Get ready. Software will get installed, configuration files will get edited, nodes will boot, lights will blink, messages will get passed, and we will have a cluster. Joy.
If you are following along from part one of this series, you should be chomping at the bit to get some software on the cluster. Not to worry, in this installment will get those switch lights blinking. The entire cluster measures, 40 inches (102 cm) high, 24 inches (61 cm) wide, 18 inches (46 cm) deep and is shown in Figure One Below. (See part one for more and bigger pictures). It is also quite mobile (check out the wheels!). There is a single power cord and room on top of the rack to place a monitor and keyboard (only if needed). The DVD reader/burner can accommodate vertical loading as well.
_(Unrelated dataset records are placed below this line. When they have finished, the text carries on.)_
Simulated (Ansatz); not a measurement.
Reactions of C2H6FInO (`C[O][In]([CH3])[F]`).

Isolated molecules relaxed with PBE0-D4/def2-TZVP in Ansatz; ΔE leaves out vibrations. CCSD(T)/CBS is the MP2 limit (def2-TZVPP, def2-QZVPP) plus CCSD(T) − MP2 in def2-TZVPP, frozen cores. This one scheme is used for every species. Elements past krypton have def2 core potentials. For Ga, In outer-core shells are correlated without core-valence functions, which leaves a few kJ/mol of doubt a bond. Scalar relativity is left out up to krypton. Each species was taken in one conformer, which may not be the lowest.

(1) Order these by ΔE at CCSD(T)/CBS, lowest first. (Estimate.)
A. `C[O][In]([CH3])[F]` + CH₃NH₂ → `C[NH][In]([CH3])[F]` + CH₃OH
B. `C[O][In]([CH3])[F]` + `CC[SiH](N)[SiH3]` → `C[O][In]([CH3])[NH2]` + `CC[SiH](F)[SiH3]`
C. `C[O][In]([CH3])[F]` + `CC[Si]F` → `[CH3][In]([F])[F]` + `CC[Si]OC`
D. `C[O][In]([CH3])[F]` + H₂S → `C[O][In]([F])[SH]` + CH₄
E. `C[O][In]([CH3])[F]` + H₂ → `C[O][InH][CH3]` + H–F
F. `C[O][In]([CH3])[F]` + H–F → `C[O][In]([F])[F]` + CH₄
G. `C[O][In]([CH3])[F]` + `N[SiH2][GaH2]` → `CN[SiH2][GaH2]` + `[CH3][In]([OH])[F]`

Although the font view has a certain clean look to it, the back of the cluster is where the wiring details can be seen. In Figure Two (below) you can see the how most of the wiring (both network and electrical) was done. Clean wiring is possible, but it does takes a little time, patience, and big bag of "zip-ties." The white cords are the power-strips (three total), the black cords are the power cords for the nodes, the red cables are the Fast Ethernet cables, the orange cables are the Gigabit Ethernet cables. The single blue cable is the local LAN connection. Note: the middle two nodes are missing their Gigabit NICs (they were DOA). The black bands around the cables are plastic 7 inch "zip" wire ties.
Don't worry if your cluster does not look exactly like the pictures. Customize it to your needs. After all, that is what clustering is all about.
In this installment, we are going to load up the software. This step will probably be the most challenging. Although we will provide step by step procedures, hardware problems (if any) usually show up at this point. Once we get past the initial software installation and start booting nodes, then we will have a common "baseline" from which to proceed. We need to start at the lowest level first and set up the BIOS.
BIOS SettingsThere are few BIOS setting that will help improve cluster functionality. The easiest way to set up the BIOS is to move from node to node with a monitor and keyboard. If you are lucky enough to have a KVM (Keyboard/Video/Mouse combiner) the you can attach it to the cluster. Note, however, that after installing the software you should only need to attach a monitor to the compute nodes when there is a problem.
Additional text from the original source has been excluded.